Tonight, the UK media are abuzz, talking about an “exclusive” story in Prospect magazine today about Brexit and Michel Barnier. This exclusive story has since been covered by The Sun, Mail, Telegraph and other news outlets.
There are two major problems with these pieces.
Firstly, the articles attempt to present it as news that EU negotiator Michel Barnier wishes the UK to choose between a Canada [CETA] -style free trade agreement and a Norway-style EEA (European Economic Area) approach to trade with the EU after Brexit, and that there is little to no alternative to these options that he can see.
It would be newsworthy, if Michel Barnier hadn’t already stated that repeatedly, months ago.
Mr Barnier has previously said:
“Norway, Iceland and Liechtenstein have chosen to be part of the Single Market, to accept their rules, and who make a financial contribution to European cohesion. But I also think of Canada with who we’ve just negotiated a highly ambitious free trade agreement. Canada is not part of the Single Market and therefore has neither the opportunities nor the obligations. I’m sure everyone understands it will not be possible for a third country to combine simultaneously the benefits of the Norwegian model with the weak constraints of the Canadian model.”

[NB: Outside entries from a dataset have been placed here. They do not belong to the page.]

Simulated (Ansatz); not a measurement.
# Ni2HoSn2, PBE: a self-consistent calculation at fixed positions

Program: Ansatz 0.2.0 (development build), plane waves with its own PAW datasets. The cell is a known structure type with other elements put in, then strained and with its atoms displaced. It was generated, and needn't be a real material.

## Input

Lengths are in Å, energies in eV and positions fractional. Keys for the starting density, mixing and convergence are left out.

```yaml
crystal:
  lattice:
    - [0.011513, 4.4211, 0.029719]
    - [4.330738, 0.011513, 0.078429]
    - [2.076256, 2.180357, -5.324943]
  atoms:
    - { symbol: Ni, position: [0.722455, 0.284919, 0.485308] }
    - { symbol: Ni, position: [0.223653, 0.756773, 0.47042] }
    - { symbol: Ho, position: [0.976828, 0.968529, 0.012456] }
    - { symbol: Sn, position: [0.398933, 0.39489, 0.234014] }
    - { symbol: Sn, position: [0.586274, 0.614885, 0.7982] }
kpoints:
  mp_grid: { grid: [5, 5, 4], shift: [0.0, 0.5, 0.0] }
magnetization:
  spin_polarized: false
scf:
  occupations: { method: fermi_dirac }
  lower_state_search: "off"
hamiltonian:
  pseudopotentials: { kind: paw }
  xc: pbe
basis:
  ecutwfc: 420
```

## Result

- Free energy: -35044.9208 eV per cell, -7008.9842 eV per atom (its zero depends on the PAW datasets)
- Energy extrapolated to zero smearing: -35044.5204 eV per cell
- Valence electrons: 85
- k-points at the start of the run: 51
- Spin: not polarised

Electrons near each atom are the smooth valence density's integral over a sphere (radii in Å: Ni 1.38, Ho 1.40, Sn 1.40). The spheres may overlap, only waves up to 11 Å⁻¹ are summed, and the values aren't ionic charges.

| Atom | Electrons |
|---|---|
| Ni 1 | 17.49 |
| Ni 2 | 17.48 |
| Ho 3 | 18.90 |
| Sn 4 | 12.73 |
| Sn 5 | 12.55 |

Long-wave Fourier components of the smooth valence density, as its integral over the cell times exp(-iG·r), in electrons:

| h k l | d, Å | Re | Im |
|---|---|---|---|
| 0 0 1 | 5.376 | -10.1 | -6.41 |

On the 21st of September in an official speech, Michel Barnier said:
"6 months have gone by since Theresa May's letter on 29 March 2017. 6 months will be necessary to allow for ratification before 29 March 2019. There is therefore only one year left: To swiftly reach an agreement on the United Kingdom's orderly withdrawal and to provide certainty where Brexit has created uncertainty: for citizens, for beneficiaries of EU programmes, for the new borders, particularly in Ireland. To subsequently define the length and precise conditions of a short transition period, if the British government requests one. To begin scoping our future relationship, in parallel to the finalisation of the withdrawal agreement. We will obviously continue to trade with the United Kingdom. The future trade deal with the United Kingdom will be particular, as it will be less about building convergence, and more about controlling future divergence. This is key to establishing fair competition. Naturally, if the United Kingdom wanted to go further than the type of free trade agreement we have just signed with Canada, there are other models on the table. For example, Norway and Iceland have chosen to be in the Single Market, to accept the rules, and to contribute financially to cohesion policy. But one thing is sure: it is not – and will not – be possible for a third country to have the same benefits as the Norwegian model but the limited obligations of the Canadian model. And naturally, any agreement must respect the regulatory autonomy of the EU, as well as the integrity of its legal order. Ladies and gentlemen, this new relationship will go well beyond a trade relationship and will also involve an external, security and defence dimension."
Reports on Politico had him saying:
“We are not going to mix up models...but each model is available.”
Why is the British media is going wild about these articles in Prospect magazine, when they are merely going over what he had already stated publicly?
The second flaw in these Prospect articles is in their description of the Norway model:
“Norway represents soft Brexit: it lives by nearly all EU rules, including on immigration, even though it doesn’t have a hand in writing them. As a result, it can trade in the single market as if it were an EU member.”
The EFTA/EEA states such as Norway are not in the European Union, so by definition they don’t follow “nearly all EU rules” in fact, if we want to be pedantic, they don’t follow any EU rules but they do mirror those EU rules which have bearing on the Single Market.
Neither are they subject to the EU’s Treaty that calls for “an ever closer union among the peoples of Europe”. Instead, they are subject to the rules of the EEA (European Economic Area) agreement.
To quote the EFTA website:
“The EEA Agreement does not cover the following EU policies: Common Agriculture and Fisheries Policies; Customs Union; Common Trade Policy; Common Foreign and Security Policy; Justice and Home Affairs; or Monetary Union (EMU).”
If the UK had a relationship with the EU like Norway then, we would be exempt from many EU policy areas. We would no longer be constrained by Article 34 of the EU treaties, which transfers huge powers from the UK to the EU.
Does that sound like living by “nearly all” EU rules?
In addition, if the UK had a Norway-style relationship with the EU, we would be able to make our own trade deals, regain our WTO seat, run our own foreign policy (limited of course by our rights and obligations under NATO) and would no longer be subject to EU rules on fisheries. We would also technically have input into EU rules.
In summary then, Prospect magazine have made two gaffes – one is reporting things that are already in the public domain as news. The second is claiming that Norway “lives by nearly all EU rules…even though it doesn’t have a hand in writing them” when both points are incorrect.